Supercomputing Laboratory - Home

Skip to Main Content

University of California, Riverside

CSM Supercomputing Laboratory

Selected Projects

Optimizing Multi-dimensional MPI Communications on Multi-core Architectures

Multi-dimensional MPI communications, where MPI communications have to be performed in each dimension of a Cartesian communicator, have been frequently used in many of today's high performance computing applications. While single-dimensional MPI communications have been extensively studied and optimized, little optimization has been performed for multi-dimensional MPI communications.

In this research, we consider all communications in all dimensions together and optimize the total communication time in all dimensions. We demonstrate that the default process-to-core mappings in today's state-of-the-art MPI implementations provided by MPI_Init() and MPI_Cart_create() are often sub-optimal for multi-dimensional communications. We propose an application-level tile-based multicore-aware process-to-core re-mapping scheme that is capable of achieving optimal performance for multi-dimensional communications. By re-mapping computational processes to hardware cores using a tiling technique, the communications are re-distributed to minimize the inter-node communications. The proposed technique improves the performance by up to 80% over the default Cartesian topology built by Cray's MPI implementation MPT 3.1.02 on the world's current fastest supercomputer, Jaguar, at Oak Ridge National Laboratory.

Fault Tolerant Extreme Scale Computing: An Algorithmic Approach

In today's high performance computing practice, fail-stop failures, where where a failed process stops working, are often tolerated by checkpointing/restart. While checkpointing/restart is usually very general and can often be used in many types of systems and to a wide range of applications, it often introduces a considerable overhead especially when computations reach petascale and beyond or applications modify a large mount of memory between two consecutive checkpoints.

In this research, we propose to design algorithm-based recovery techniques to tolerate fail-stop failures according to the specific characteristics of an application. While they are challenging to design, algorithm-based recovery schemes often introduce a much less overhead than the more general periodical checkpointing technique. Because no expensive periodical checkpointing is necessary during the whole computation and no roll-back is necessary after a failure, the proposed algorithm-based recovery techniques are often highly scalable and have a good potential to scale to extreme scale computing and beyond.

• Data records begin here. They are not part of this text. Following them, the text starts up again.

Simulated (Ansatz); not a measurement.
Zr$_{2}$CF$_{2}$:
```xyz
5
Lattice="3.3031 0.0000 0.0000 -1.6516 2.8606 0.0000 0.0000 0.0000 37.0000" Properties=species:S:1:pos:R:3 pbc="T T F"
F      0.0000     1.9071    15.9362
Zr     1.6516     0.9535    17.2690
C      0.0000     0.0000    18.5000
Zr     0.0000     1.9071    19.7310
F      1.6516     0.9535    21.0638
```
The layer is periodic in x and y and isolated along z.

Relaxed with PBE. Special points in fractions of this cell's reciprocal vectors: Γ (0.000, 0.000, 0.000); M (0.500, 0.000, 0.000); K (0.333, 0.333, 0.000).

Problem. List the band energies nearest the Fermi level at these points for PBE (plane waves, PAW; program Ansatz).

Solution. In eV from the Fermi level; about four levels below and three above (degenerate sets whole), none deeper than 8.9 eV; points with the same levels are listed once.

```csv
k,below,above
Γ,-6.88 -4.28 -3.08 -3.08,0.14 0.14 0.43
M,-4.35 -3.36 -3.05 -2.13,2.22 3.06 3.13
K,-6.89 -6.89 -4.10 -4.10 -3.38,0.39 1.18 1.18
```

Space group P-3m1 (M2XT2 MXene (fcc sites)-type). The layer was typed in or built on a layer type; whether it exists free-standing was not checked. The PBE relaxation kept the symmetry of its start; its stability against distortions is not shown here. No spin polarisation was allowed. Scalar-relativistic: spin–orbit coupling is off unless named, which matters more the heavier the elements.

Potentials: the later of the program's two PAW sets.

Numerically Stable Real Number Error/Erasure Correcting Codes

Error/Erasure correcting codes are often defined over finite fields. However, in many applications, codes defined over finite fields may not work and codes defined over real-number (or complex-number) fields have to be used to correct errors/erasures. It has been proved in previous research that for every error/erasure correcting code defined over finite field, there is a corresponding code in the real-number field. However, due to the round-off errors introduced by the floating point representation of real numbers in today high performance computer architecture, it is often inappropriate to just directly use the finite field error/erasure correcting techniques to correct errors/erasures in real numbers.

In this research, we explore numerically stable algorithms to correct errors/erasures in floating-point numbers through research in three areas: i). Random error/erasure correcting codes; ii). Error correcting via linear programming; and iii). Techniques to improve stability. We also work on developing the numerically best floating-point error/erasure correcting codes.

Large Scale Reservoir Simulation through Petascale Supercomputing (collaborating with the Petroleum Engineering Department at the Colorado School of Mines)

To address the increasing concerns regarding greenhouse gas emission and its impact on global climate, CO2 geologic sequestration, i.e., injecting large amounts of CO2 into deep subsurface formations for long-term storage, is considered to be among the most promising, viable approaches for near-term implementation. To evaluate whether geologic storage is a viable technology for reducing atmospheric emissions of CO2, it is necessary to understand and investigate the conditions under which large amounts of CO2 can be injected and stored safely for a long time (centuries to millennia) in geologic formations, which is controlled by complicated processes of CO2 multiphase flow and transport, coupled with site-specific geothermal, geochemical and rock mechanical effects.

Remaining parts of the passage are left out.